Recent successes in artificial intelligence, for instance, the victory of AlphaGo and the agent that learned to play Atari games have put Deep Reinforcement Learning into the public speech. But what is it and how can we actually use it, for more than playing video games? (not that there’s anything wrong with having a bit of fun, of course).

The reinforcement learning problem goes as follows:

  • An agent receives a state from the environment.
  • The agent takes an action based on this state. The state is a domain-specific, loosely defined abstraction considered to have all the information the agent needs to execute this action.
  • The action is taken in order to maximize a total or long-term reward (not dependent only in the current state).
  • The environment responds with a reward, a new state and some metadata (for example, if the agent died).
  • The state is updated and the loop repeats.

This formalism is abstracted out often as a Markov Decision Process (MDP). The theory behind Markov Decision Processes is well established, and proving that a reinforcement learning algorithm converges (meaning that it successfully finds the right policy) reduces to prove the same thing on the underlying MDP. Now the main difference is that MDP’s assume that the agent has knowledge of the transition function, whereas in Reinforcement Learning we only observe what the new state is, but have no idea of the underlying mechanism generating such state. So algorithms that would work for an MDP, for instance, dynamic programming (planning today’s optimal action conditionally on the current state and the likely distribution of states tomorrow, and their value), would not make sense in Reinforcement Learning, because we are missing information.

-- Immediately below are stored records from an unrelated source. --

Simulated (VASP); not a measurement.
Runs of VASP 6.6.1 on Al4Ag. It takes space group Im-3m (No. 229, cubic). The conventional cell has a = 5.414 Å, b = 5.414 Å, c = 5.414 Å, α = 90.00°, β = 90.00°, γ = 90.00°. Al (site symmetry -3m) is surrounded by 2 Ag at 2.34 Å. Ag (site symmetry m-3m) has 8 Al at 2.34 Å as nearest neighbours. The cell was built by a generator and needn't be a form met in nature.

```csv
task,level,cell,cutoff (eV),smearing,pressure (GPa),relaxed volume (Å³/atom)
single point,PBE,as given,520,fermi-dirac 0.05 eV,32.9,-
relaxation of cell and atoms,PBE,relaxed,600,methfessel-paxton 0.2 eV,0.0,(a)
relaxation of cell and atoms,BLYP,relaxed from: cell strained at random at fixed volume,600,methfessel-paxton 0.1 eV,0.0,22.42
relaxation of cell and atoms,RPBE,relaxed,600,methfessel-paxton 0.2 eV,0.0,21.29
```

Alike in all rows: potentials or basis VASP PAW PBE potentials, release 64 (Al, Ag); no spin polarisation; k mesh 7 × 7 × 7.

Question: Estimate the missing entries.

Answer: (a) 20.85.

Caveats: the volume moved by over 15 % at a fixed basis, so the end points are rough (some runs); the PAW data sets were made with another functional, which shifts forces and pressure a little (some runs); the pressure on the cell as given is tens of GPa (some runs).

So what we do in Reinforcement Learning is to calculate from experience the so-called Q-function. For a state s and action a, Q(s,a) denotes the “quality” (expected reward) of taking action a in state s. Depending on the nature of the problem we are facing, whereas episodic or non-episodic, different algorithms are used. Episodic here means that there is a certain final state, from which there is no further interaction:  say, a videogame in which either your character (the agent) dies, or a final state where it wins is reached. Other problems are non-episodic, for instance, learning to read is a non-episodic task.  This forces us to think of different ways of updating our knowledge of the Q-function: in the episodic case, we just wait until the end of the episode and take the value of the Q-function as the average reward of playing action a in state s, or we update it online in the case of non-episodic tasks. Here we use either the SARSA algorithm or Q-Learning. Once the Q-function is computed, the policy derived from it is simply choosing, at each state, the action a that maximizes Q(s,a).

Where does deep reinforcement learning come into play? When the state space is small, the methods above work reasonably well:  we just update a lookup table “somehow” (depending on the nature of the problem) and we are done. When the state space is large, this won’t do anymore, because we may not be able to store all this information, nor to efficiently access it. One way out of this problem is to parameterize the Q-function by the weights of a neural network W, such that we have now Q(s,a,W) and update them incrementally: the workflow goes as the reinforcement learning problem, but now the agent will “go to sleep” and use a random sample of the previously observed history to update the weights of the network through back propagation.

The “random sample” bit is crucial and one of the main tricks of the Nature paper where this research first appeared. This helps break correlations between data points, to avoid the situation where you are only updating you network weights from a limited set of experiences. This speeds up training considerably.

Applications and use cases

How can we use Deep Reinforcement Learning? One application is UI optimization: here, the UI designer is the agent; the state is the context in which the user of an application is (timestamp, location, user/ behavioral data); the action is the layout we present to the user and the reward is whether there is a conversion or a prescribed engagement goal has been reached.

Another example is classifier selection: this helps us assess the performance of a collection of recommendation systems in the wild, as opposed to “synthetic” metrics: our action is the recommendation system from which we issue a recommendation to a website visitor, and we define the reward in a similar way as above. After some time of experimentation, the best recommendation system is chosen, based directly on user feedback.

Finally, an interesting achievement is the use of Deep Reinforcement Learning within Google to reduce by 40% the cooling bill on their own data center. Although certainly there are other methods to achieve this (control engineers know this very well), it provides a practical use case of the technology.